Are there the differences about sound between these modes? If not, why does it must use 2 modes only for gapless playback?
Yes they are different now and will evolve differently.
Before discovery mode would download (cache) then play tracks one by one, so each track would be separated by the time it would take to download the track. Concert mode would download all tracks in the queue so you would have a longer wait time before playback starts but less between tracks. Why there’s still a gap even in concert mode I’ll explain later.
Right now discovery mode still employs the same scheme but concert mode now starts after the first track is downloaded and preloads the sub-sequential track(s)
during playback. The goal is to achieve this without a loss in sound quality, which can be verified by performing A/B comparisons, between the 2 playback modes.
In the future, we’ll either achieve concert mode to be truly gapless without any degradation to sound quality, in which case discovery mode can either be removed OR changed into a non caching playback mode OR a playback with a small buffer like Roon for fast music discovery / less critical listening. Or perhaps we’ll manage to make this type of playback identical sounding to full cache tracking in which case the only advantage of concert mode would be to have stable playback on unstable internet connections.

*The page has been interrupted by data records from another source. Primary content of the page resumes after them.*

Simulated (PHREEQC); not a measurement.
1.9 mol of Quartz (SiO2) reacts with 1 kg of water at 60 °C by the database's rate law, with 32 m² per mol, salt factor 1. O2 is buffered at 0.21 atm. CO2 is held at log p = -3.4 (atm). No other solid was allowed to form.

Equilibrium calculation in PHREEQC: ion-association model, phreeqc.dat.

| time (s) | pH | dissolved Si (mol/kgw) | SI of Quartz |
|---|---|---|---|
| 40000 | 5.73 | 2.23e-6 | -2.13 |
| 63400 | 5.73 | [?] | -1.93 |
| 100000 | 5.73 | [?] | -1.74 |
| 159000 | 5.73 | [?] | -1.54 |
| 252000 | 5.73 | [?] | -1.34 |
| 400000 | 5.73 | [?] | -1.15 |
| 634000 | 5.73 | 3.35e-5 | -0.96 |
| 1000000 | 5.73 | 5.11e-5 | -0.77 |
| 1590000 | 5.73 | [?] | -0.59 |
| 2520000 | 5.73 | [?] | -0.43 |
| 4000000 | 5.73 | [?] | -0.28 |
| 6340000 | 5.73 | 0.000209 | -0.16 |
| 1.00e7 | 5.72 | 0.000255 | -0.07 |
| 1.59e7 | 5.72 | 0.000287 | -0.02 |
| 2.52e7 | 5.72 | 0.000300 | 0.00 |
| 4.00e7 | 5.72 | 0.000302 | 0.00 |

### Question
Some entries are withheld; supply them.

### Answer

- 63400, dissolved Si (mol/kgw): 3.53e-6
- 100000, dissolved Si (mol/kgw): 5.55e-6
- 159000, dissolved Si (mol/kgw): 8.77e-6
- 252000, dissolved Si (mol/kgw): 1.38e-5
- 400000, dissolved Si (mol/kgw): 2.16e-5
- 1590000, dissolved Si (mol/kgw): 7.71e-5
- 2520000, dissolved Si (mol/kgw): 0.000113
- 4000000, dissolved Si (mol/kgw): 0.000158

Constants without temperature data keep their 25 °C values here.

It could also eventually lead to just having a cached/non cached checkbox in stead of 2 playback modes.
But we cannot know how this is going to end up as there’s a lot of coding and development evolved with each step, and we do want to be able to verify sound quality implications of each step to the previous, so although this makes it a much longer road to travel, it’s one that provides us with the best night’s rest knowing we left no stone unturned.
Now to circle back to why there’s that gap in the first place, even in the initial concert mode playback scheme, there’s more to it then just downloading / caching the track, the track is also processed by an engine we have to think up a fancy name for, which was an
@EuroDriver morning shower idea on why bit identical files can sound different when downloaded from different sources, locations or media. This has been a controversial topic of discussion since the early days of digital file playback starting with different methods of CD ripping, where CD rips were considered to sound different depending on the ripping software used, the ripping drive used, power supplies used while ripping, etc. Nowadays this more or less moved to local file playback versus play from NAS or stream from online sources, where you can even have a preference for Tidal or Qobuz. This engine/process is a vital part of XDMS and not only provides a significant boost in sound quality but also aims at making the actual “source of bits” irrelevant.